Magical Minca Colombia

For my last night in the Sierra Nevada region I took the advice of my mountain bike guide/friend Tom Wilkinson of Elemento to stay in the town of Minca Colombia.  He told me it was “magical”.  How could I not spend some time in somewhere that was “magical’?  So I made my way up there.  This sounds like something easy to do, but to get there I took a “moto”, which is literally taxiing by becoming a passenger on a motorcycle.  Yes, you ride on the back.  Sorry, I don’t have any photos of this.  12,000COP or about $7 and a bit under an hour later I was in Magical Minca Colombia.

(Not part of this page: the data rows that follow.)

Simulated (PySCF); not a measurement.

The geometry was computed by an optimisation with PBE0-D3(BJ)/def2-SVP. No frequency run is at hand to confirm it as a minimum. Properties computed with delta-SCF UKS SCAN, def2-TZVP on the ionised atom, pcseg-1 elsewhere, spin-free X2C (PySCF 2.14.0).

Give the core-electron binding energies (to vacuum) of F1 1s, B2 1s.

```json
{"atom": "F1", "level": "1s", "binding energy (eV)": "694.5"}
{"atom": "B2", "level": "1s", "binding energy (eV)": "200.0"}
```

This is where I stayed for my night in Minca: Oscar’s Place.  If you want to relax, with amazing views of the Caribbean, clean accommodations, and a great outpost for Sierra Nevada adventures, then this is the place for you.  Great star gazing too.



Minca is known as being one of the best places in the world to start a bird watching tour.  There’s the largest variety of bird species in the world in the surrounding area.  I was interested to see some of these tropical birds.  From the balcony of a local restaurant I saw this little friend, a parrot (loro,) as well as some hummingbirds. By some, I mean more than I’ve ever seen before.  There were probably fifty of them flying around.  Magical.


Sunset through the foliage.


This stream is on Oscar’s property.  It’s only a few minutes away.  While on the path to the river I saw two toucans in the jungle foliage.  It’s truly. . . magical.


Another pic of the stream.


This is the view from the shower at Oscar’s Place.  Ya, not bad.


There’s a lot to do from Minca.  Some great waterfalls are only an hour walk, or 10 minute mototaxi ride away.  There’s a bird sanctuary further up the mountain.  The area is also famous for some of Colombia’s best drug: coffee.  There is one plantation here that utilizes equipment over 100 years old in order to pick, and roast their beans.  Every time the machine breaks down they need to fabricate the part.  It’s apparently a brilliant system, using aqueducts to transport the beans down the hill to be dried and roasted.  I definitely want to go back and explore this area more.  That’s the problem with Colombia: there’s so much to see; or as the Travel Colombia site says: “The Only Risk is Wanting to Stay” o en espanol “El solo riesgo es te quieres quedar.”